Buy a home on Facebook
A new app on Facebook will allow you to use the social media site to to buy a home or check out your future tenants, and use your friends network to sell a room or property.
The first “fully-integrated” property app on Facebook, Property Place, already has 400,000 properties listed, even though it doesn't leave beta testing until the end of this month.
Unlike property-search giants Zoopla or Rightmove, you can advertise your property to sell or rent directly, with no agent in between.
The website uses similar property feeds to many other property websites, so it already lists a similar number of properties for sale or rent as Zoopla does, but that's around half the number listed on Rightmove, which says it lists one million.
At Property Place, as you'd expect, you can search for properties by post code, and then narrow your search by price, bedrooms, and type of property.
The app could lead to lower costs
The vast majority of the properties listed on the app currently come from Guardian Media Group data, which contains estate agent and developer properties and is updated every 12 hours. When the app goes fully live, which should be at the end of January, it will receive a boost from more estate agents feeding their properties directly to it.
The rest of the properties currently listed have been uploaded directly by sellers or landlords. This is the biggest feature of the property tool, in my opinion: that home owners and landlords can list their properties or spare rooms directly on their own Facebook pages, and that these will show up side-by-side with agent-listed properties in searches by post code.
Direct listings is certainly not a new idea, but other websites that have tried to build critical mass by allowing users to sell directly have attracted fewer listings and fewer visitors from buyers, and have not been able to compete with Rightmove and Zoopla.
If Property Place succeeds then, it will have a big advantage over the incumbent property search giants. By combining estate-agent listings with private ones through a popular social media outlet, I think it has a fair chance of success.
The good news for us is that this app could make it easier to attract buyers when selling directly, which means better deals for buyers, sellers, tenants and landlords, and fewer deals where a middleman takes a cut.

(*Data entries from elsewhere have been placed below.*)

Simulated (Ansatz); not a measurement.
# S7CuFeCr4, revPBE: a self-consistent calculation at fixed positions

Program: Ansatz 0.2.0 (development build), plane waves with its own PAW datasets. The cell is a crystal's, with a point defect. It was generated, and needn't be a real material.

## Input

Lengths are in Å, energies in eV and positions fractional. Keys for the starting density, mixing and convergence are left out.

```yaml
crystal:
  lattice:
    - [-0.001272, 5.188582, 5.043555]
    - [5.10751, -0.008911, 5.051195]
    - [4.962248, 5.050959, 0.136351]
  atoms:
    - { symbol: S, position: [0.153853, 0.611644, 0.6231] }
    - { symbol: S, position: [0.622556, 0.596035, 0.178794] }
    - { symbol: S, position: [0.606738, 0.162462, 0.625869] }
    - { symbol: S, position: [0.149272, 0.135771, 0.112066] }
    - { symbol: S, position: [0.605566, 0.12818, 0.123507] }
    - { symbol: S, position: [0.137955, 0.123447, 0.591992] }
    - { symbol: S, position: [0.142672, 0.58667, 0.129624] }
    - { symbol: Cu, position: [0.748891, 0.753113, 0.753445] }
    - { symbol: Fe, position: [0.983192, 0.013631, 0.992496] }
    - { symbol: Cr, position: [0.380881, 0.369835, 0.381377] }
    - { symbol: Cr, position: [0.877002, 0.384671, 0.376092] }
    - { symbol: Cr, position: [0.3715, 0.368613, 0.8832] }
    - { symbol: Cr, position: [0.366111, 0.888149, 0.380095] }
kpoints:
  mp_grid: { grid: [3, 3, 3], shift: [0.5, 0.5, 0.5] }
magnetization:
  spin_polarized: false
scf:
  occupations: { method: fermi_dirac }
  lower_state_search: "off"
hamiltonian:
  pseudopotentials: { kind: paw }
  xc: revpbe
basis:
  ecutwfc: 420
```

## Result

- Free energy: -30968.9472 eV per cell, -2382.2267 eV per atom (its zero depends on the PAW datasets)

Landlords and sellers benefit from profile information
On top of that, I think that landlords, sellers and those with rooms to rent could benefit from checking out the Facebook profiles of any potential buyers or tenants. Conversely, tenants could check out the landlord to see if they can ascertain anything about their character too.
Use your network to sell your property
The idea is that people will also use their contacts – their Facebook friends – to look for potential buyers. And, if not their friends, then friends of friends, and out into the wider network.
If we're truly seven people away from everyone else, there might be something in this, particularly when you want to rent out a spare room. However, I still think that the easiest way to find a property to buy or rent would be to search for it by post code, rather than go through layers of Facebook friends.
Some of us probably won't be able to benefit in full from all the features, because we're not on Facebook, and many of the 30 million UK accounts are probably owned by people too young to be thinking about buying or renting. However, if this app is successful, Facebook could attract a fresh batch of property-hungry fans.
The idea for Property Place came from an Office of Fair Trading report in 2010 calling for more innovation in the property market, and it certainly seems to have done that. It has joined AssuredSale, another innovator I wrote about in New way to stop your home sale falling through that was inspired by the same report.